I am trying to webscrape "https://www.futbol24.com/" and I am recognised as bot. I tried everything, including the removal of signatures in the javascript of chromedriver.exe, or changing user-agent and proxy, or playing with the several chrome_options.
However, I do reach the website if I simply use Chrome while it always fail whenever I use chromedriver instead. I think there may be something in the headers suggesting to the website when I try to access it by script or not. However, it seems it is impossible (or quite diffucult) to change the headers.
I am not expert about networking, so there may be some solution I could not find yet. Can somebody help me with that?

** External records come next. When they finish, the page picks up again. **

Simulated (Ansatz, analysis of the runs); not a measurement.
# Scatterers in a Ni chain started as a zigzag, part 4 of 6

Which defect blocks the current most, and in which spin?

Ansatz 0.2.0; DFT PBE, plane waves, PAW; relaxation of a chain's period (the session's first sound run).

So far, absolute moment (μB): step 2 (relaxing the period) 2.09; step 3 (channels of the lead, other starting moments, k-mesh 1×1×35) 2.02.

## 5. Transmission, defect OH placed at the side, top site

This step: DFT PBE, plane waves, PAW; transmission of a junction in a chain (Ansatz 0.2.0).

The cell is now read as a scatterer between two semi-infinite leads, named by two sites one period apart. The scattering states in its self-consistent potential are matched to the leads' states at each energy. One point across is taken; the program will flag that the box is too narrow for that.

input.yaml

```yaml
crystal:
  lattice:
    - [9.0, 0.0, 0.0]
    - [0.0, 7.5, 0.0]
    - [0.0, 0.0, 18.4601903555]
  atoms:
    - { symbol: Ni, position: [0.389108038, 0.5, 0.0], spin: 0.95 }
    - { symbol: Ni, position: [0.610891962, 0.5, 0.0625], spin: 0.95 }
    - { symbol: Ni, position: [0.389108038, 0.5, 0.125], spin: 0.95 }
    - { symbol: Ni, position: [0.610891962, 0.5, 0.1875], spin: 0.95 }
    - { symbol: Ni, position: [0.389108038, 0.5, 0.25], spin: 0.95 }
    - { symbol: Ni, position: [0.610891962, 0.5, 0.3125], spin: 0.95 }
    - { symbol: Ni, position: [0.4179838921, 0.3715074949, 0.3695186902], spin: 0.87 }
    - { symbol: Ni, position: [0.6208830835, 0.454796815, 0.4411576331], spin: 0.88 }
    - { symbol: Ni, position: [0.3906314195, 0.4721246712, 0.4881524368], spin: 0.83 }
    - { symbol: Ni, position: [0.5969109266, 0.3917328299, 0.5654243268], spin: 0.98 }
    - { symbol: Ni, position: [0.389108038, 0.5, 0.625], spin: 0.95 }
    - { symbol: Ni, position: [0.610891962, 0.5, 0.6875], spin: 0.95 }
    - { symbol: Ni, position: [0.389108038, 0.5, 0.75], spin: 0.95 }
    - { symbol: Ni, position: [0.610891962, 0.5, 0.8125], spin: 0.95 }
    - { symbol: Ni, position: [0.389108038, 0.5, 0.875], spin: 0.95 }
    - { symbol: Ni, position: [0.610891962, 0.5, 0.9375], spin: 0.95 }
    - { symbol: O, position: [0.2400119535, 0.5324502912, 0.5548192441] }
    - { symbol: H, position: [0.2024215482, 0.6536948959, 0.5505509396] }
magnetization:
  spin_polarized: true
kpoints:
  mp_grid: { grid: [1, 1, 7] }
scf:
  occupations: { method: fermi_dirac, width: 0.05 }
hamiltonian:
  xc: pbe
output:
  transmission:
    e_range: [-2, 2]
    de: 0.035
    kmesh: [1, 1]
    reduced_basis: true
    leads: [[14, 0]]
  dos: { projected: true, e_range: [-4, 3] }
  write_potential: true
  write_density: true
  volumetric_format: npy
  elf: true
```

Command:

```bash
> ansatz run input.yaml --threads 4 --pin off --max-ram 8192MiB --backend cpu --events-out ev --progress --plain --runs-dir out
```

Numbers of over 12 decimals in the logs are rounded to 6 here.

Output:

CodePudding user response:
you can use undetected-chromedriver
CodePudding user response:
Try this. It seems no problem
ChromeDriver driver;
ChromeOptions options = new ChromeOptions();
options.AcceptInsecureCertificates = true;
var service = ChromeDriverService.CreateDefaultService();
service.HideCommandPromptWindow = true;
options.BinaryLocation = @"Chrome\Chrome\Chrome.exe";
options.AddArguments("user-data-dir=/path/to/your/custom/profilotest");
options.AddArguments(new List<string>() { "no-sandbox", "disable-gpu" });
//options.AddArgument("headless");
options.AddUserProfilePreference("browser.download.useDownloadDir", true);
options.AddArguments("--browser.helperApps.neverAsk.saveToDisk=pdf");
options.AddUserProfilePreference("plugins.always_open_pdf_externally", true);
driver = new ChromeDriver(service, options);
driver.Navigate().GoToUrl("https://www.futbol24.com");